Home Utilities Co. v. Revere Copper & Brass, Inc.

Decision Date11 April 1956
Docket NumberNo. 147,147
PartiesHOME UTILITIES COMPANY, Incorporated, v. REVERE COPPER and BRASS, Inc., et al.
CourtMaryland Court of Appeals

Paul F. Due, Baltimore (Harry Silbert and Melvin J. Sykes, Baltimore, on the brief), for appellant.

William L. Marbury, Baltimore (John W. Avirett, 2nd and Piper & Marbury, Baltimore, on the brief), for appellees.

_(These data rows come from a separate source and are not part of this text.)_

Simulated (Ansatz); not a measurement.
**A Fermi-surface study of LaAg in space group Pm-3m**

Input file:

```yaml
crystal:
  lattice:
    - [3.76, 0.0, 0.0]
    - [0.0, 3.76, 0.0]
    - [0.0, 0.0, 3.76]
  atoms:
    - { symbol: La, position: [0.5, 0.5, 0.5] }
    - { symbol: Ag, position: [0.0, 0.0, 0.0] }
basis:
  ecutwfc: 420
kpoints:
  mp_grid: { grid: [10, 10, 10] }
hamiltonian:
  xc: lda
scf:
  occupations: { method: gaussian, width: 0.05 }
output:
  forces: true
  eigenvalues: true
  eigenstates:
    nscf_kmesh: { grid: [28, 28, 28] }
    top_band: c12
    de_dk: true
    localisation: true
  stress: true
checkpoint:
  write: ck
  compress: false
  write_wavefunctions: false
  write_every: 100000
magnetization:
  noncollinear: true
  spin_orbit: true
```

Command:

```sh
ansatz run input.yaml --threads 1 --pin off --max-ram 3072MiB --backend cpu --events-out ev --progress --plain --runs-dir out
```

Before BRUNE, C. J., and DELAPLAINE, COLLINS, HENDERSON and HAMMOND, JJ.

HENDERSON, Judge.

By bill for declaratory judgment, the appellant launched another attack upon the 'Fair Trade' Act, Code 1951, Art. 83, secs. 102-110, and particularly upon the so-called 'non-signer' provisions. The undisputed facts show that the appellant wilfully and knowingly advertised and offered for sale appellee's trade marked products at less than the price stipulated in contracts entered into by the appellee with others. Sec. 107 of the Article provides that under such circumstances the person so advertising, offering for sale or selling, whether or not a party to such a contract, is guilty of unfair competition and is subject to an action at the suit of any person damaged thereby. After a hearing at which the facts were stipulated, the Chancellor dismissed the bill and granted the appellee's counterclaim for an injunction. It seems unnecessary to state the facts in detail. It is sufficient to note that the complainant sells merchandise, including 'Revere Ware', both within and without the State, does not engage in sales below cost, but attempts to produce a gross profit of twenty per cent on all items sold. Although the complainant has not signed any Fair Trade contract in regard to 'Revere Ware', it has purchased it from distributors with knowledge of such agreements, and has sold these trade marked products at prices below those specified in the agreements, and has continued to do so after notice to desist.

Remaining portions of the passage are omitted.